The Journal reported on the possibility of this request last week, citing officials' concerns that these records could prove relevant in the cases. One of the biggest problems, for example, has been proving that anyone who brings a suit has actually been the subject of surveillance. If old records are purged and new ones aren't collected, groups with legitimate complaints could be unable to defend them. Complicating this, however, is the fact that the administration has given up virtually no data about who is being watched over the course of these lawsuits. Purging records might destroy evidence, but it's not clear how groups like the ACLU will get access to it if it's kept.

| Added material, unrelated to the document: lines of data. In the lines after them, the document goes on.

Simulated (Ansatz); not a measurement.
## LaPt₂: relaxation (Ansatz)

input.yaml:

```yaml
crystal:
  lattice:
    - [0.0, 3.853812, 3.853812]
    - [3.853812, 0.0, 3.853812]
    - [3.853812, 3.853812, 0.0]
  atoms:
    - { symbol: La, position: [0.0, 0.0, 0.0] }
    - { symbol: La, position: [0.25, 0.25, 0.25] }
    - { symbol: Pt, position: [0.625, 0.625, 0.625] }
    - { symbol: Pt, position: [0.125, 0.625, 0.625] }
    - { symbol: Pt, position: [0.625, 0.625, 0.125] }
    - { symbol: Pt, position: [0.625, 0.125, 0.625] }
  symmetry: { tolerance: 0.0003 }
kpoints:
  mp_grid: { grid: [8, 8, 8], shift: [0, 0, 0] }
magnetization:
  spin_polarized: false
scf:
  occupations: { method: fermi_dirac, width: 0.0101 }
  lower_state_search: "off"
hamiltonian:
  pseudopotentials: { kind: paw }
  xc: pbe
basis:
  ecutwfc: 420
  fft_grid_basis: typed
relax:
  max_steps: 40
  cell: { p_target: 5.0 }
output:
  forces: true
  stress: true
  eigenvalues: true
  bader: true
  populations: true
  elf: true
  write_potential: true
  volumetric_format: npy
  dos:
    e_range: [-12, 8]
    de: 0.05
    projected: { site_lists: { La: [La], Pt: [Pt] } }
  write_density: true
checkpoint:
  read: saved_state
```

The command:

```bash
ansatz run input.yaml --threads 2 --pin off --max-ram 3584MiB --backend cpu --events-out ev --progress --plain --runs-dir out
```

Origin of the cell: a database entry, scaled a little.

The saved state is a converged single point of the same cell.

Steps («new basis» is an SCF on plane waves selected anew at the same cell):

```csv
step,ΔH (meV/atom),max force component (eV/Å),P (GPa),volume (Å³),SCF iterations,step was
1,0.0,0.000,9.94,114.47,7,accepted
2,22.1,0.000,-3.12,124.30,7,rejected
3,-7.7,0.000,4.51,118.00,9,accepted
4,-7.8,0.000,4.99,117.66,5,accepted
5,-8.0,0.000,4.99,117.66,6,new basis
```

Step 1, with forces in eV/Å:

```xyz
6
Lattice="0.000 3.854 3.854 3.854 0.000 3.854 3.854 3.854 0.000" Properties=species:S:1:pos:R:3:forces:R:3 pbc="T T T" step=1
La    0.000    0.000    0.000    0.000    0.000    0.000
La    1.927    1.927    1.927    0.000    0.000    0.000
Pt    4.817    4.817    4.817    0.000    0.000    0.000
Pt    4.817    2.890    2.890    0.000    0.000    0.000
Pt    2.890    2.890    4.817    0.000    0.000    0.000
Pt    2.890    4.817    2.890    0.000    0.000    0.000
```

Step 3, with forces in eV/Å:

Under the request, the information wouldn't simply be kept in the same state it's in now. It would be preserved in government computers, but NSA analysts would not be able to query it, theoretically minimizing the possibility of privacy violations. In a statement given last week, the EFF agreed that the government should save the phone records as long as they would be unsearchable, but legal director Cindy Cohn expressed skepticism that the government was doing more than looking for a way to "throw rocks at the litigation."

As this request is being made, the administration is also weighing the long-term future of the phone surveillance program. Obama has promised to end the practice of storing records in an NSA database, but he has held off on announcing a specific course, opting to ask for recommendations from the intelligence community. The program's data could instead be held by phone companies or another third party, or the program itself could be abolished, with agencies instead relying on other laws to subpoena individual records.

Update: ACLU legal director Jameel Jaffer has issued a statement on the request:

This is just a distraction. We don't have any objection to the government deleting these records. While they're at it, they should delete the whole database.

Update 2: EFF staff attorney Mark Rumold says the group was never approached about the changes:

We agree with the government in principal that they're under an obligation to preserve evidence, but we're a bit confused as to why this filing in the FISC and inquiries from the press are the first we've heard about the issue. They never approached us to discuss it, but we would certainly be open to discussing a reasonable solution. But it's disheartening to see the government try to hold the privacy of all Americans hostage to score PR points.

Making matters worse, they've been under court order to preserve evidence in the MDL and, subsequently, Jewel since 2007. We've gotten no indication that they've complied with that order.